Guys With Their Rides 17: Bruce and His 1964 Studebaker Challenger R4 Tribute
We enjoy coming across car lovers who dare to be different and their attention to detail pulls together a unique build that completely goes against the grain of what you’ll typically find at your local car show. Our latest “dare to be different” encounter occurred last December 7th at the High Octane South Jersey annual toy drive when Bruce and his sleeper 1964 Studebaker Challenger two door post coupe ended up staged next to our 1984 Cadillac Eldorado Biarritz. When Bruce pulled up next to us, the throaty exhaust hinted his Stude wasn’t relying on an inline six, so we had to learn more.
We quickly learned from Bruce his Challenger was a recently completed frame-off restoration in which it sounds and show that he spared no expense. For starters, Bruce relied on the expertise of David E. Thibeault, the owner of Studebaker Parts and Services Maynard, Massachusetts to supply the parts needed for the restoration while nearby Studebaker restorer Robert J. Munter at his unassuming WCD Garage located in Northborough, Massachusetts handled the ground up rebuild of this Challenger. We shouldn’t call it a restoration as its more of “what-if” tribute car, but more on that later.
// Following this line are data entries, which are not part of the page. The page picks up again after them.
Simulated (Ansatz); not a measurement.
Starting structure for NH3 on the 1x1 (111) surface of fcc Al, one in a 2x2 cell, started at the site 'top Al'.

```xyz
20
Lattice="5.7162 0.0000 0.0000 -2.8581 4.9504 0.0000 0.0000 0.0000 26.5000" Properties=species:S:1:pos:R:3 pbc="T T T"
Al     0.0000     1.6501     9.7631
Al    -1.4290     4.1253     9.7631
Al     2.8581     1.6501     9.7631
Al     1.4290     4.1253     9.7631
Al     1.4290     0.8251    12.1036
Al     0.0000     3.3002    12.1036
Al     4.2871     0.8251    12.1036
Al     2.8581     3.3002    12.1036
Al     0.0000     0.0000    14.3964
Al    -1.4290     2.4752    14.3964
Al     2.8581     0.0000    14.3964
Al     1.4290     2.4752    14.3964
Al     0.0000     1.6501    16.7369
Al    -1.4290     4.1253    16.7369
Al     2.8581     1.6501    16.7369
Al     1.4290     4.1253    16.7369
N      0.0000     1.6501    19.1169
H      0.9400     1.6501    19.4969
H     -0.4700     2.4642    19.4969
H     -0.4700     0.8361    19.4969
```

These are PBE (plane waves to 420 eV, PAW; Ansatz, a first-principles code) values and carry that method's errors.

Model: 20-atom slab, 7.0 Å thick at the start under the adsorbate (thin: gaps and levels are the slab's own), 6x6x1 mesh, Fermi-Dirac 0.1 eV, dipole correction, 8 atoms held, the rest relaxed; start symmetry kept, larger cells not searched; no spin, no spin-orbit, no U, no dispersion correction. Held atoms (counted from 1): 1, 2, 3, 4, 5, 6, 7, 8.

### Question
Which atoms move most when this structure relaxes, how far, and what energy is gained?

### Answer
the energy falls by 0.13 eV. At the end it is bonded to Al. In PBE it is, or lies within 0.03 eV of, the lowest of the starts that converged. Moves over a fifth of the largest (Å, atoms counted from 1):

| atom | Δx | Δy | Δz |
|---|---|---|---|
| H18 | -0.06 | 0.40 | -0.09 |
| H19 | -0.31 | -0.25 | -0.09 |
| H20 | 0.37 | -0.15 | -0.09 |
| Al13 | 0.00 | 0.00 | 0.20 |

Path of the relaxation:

As mentioned earlier, Bruce’s car is a ’64 Studebaker Challenger. By the fall of 1963, it was the beginning of a slow death for Studebaker as on December 9th company management announced the closure of its South Bend, Indiana and the final Lark-type car, a Bordeaux Red 1964 Daytona two-door hardtop rolled off the assembly line on December 20th. Production shifted to the company’s remaining Hamilton, Ontario facility. However, many changes took place once all production shifted to Hamilton, one of which was the consolidation of available models and the Challenger was one of the casualties. By deduction then, Bruce’s ’64 Challenger is likely one of the last South Bend produced Studebakers.
In addition to the 289 cubic inch Studebaker V8 built to R4 specifications, we love how Bruce had his sign maker figure out a way to modify an R-1 Avanti fender badge to read “R-4”, making it a one-of-one. Another great detail is how the builders incorporated an aftermarket tachometer into the dashboard that requires you to take a second look. Finally, while Bruce’s car current wears vintage Halibrand wheels, he’s currently working on having steel wheels painted to match the interior matched with chrome poverty caps. We can’t wait to see his updated Challenger once the spring C&C season. Thanks for sharing Bruce!